And over the past year the Chinese currency has been weakening against the US dollar in small but significant ways.

That's a "managed devaluation" of about 4%, says Vinesh Motwani of Silk Road Research.

But take note of when this all started to really take-off.

The G7 meeting in Japan - when currency manipulation was very much the hot topic - was in May.

At that time, China was under pressure to show that it wasn't unduly influencing the direction of its currency. In particular it had to convince the US and Japan. So if you look at the chart, it doesn't show a big dip at that point. But then the dollar does begin to gradually strengthen.

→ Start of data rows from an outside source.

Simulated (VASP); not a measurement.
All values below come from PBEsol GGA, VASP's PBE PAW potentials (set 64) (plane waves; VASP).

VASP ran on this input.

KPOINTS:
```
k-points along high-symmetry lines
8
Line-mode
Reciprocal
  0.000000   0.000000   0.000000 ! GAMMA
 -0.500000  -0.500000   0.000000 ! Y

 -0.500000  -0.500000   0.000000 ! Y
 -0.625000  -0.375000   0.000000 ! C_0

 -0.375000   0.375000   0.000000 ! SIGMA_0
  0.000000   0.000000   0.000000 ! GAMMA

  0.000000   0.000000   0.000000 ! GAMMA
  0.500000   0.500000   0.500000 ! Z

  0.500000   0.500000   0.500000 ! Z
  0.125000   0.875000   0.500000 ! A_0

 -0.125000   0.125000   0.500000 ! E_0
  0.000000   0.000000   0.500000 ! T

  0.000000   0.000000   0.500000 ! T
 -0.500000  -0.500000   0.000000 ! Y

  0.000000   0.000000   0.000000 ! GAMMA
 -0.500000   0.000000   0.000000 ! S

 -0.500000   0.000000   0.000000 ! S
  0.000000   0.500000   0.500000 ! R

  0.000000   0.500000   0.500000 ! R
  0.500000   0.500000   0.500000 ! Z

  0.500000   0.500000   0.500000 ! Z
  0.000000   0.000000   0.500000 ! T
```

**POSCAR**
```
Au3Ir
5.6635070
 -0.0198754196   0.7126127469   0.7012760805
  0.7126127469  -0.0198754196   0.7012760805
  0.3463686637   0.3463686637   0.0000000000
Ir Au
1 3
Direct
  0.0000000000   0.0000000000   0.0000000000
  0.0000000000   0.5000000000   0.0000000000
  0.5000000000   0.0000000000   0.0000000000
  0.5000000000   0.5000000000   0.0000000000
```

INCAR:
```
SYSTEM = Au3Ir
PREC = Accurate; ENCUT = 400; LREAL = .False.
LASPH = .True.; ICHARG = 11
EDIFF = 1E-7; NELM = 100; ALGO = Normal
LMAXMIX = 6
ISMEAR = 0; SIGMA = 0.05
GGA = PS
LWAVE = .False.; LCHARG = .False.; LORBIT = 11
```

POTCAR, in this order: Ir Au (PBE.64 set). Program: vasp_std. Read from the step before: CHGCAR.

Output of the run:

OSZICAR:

Now look at the chart again, this time in September, when China hosted the G20 summit. Again - a slight dip. But then soon after, more appreciation of the US dollar against the yuan.

"The G20 was a significant marker for the government," says Mr Motwani. "They needed to send the impression and perception of stability in China, and one of the most visible metrics, is a stable currency."

What appears to be happening is what Mr Motwani calls the government's desire for the yuan to have an "orderly depreciation of around 3% to 5% against the US dollar".

Image copyright AFP
Image caption A softer Chinese currency makes its exports cheaper for foreign buyers

So why is a weak yuan a good thing for the Chinese economy?

Well exports have been falling consistently, raising concerns that China's ability to sell itself out of this slowdown is at risk.

Even a slightly weaker currency - which makes Chinese goods cheaper - could help on that front.

But here's the rub: China can't allow the currency to weaken too much because of the potential blowback the country will face from both domestic and international markets.

"China's projecting power externally, via the Asia Infrastructure Investment Bank and the Silk Road Fund," adds Mr Motwani. "They're funding a lot of infrastructure projects in South East Asia, and that requires a lot of Chinese money. So it doesn't make sense for them to weaken their currency too much."

Then there's the risk of Chinese people choosing to take their money elsewhere because of lowered economic expectations at home - so-called capital flight.

Dangerous game

So China is sort of stuck in the Goldilocks syndrome. It doesn't want the yuan too strong, so that it can rejuvenate exports.

But a currency that's too weak will mean folks at home could get nervous and start taking their cash out of the country.

Not a great position to be in, especially at a time when the prospects for growth next year look shaky.

Which possibly explains why some of China's top economic officials have all chimed in saying there is no basis for the persistent depreciation of the yuan and that economic growth will help the currency stabilise.

This should be read as an attempt by authorities to deflect any concerns from international and local investors that the yuan is under officially sanctioned downward pressure.

Remember the last time the yuan was effectively devalued it led to a slump in Chinese shares and around the world.

But this is a dangerous game that the Chinese authorities are playing. With the current state of the world economy, more uncertainty and a lack of clarity in their currency policy is not what any of us need.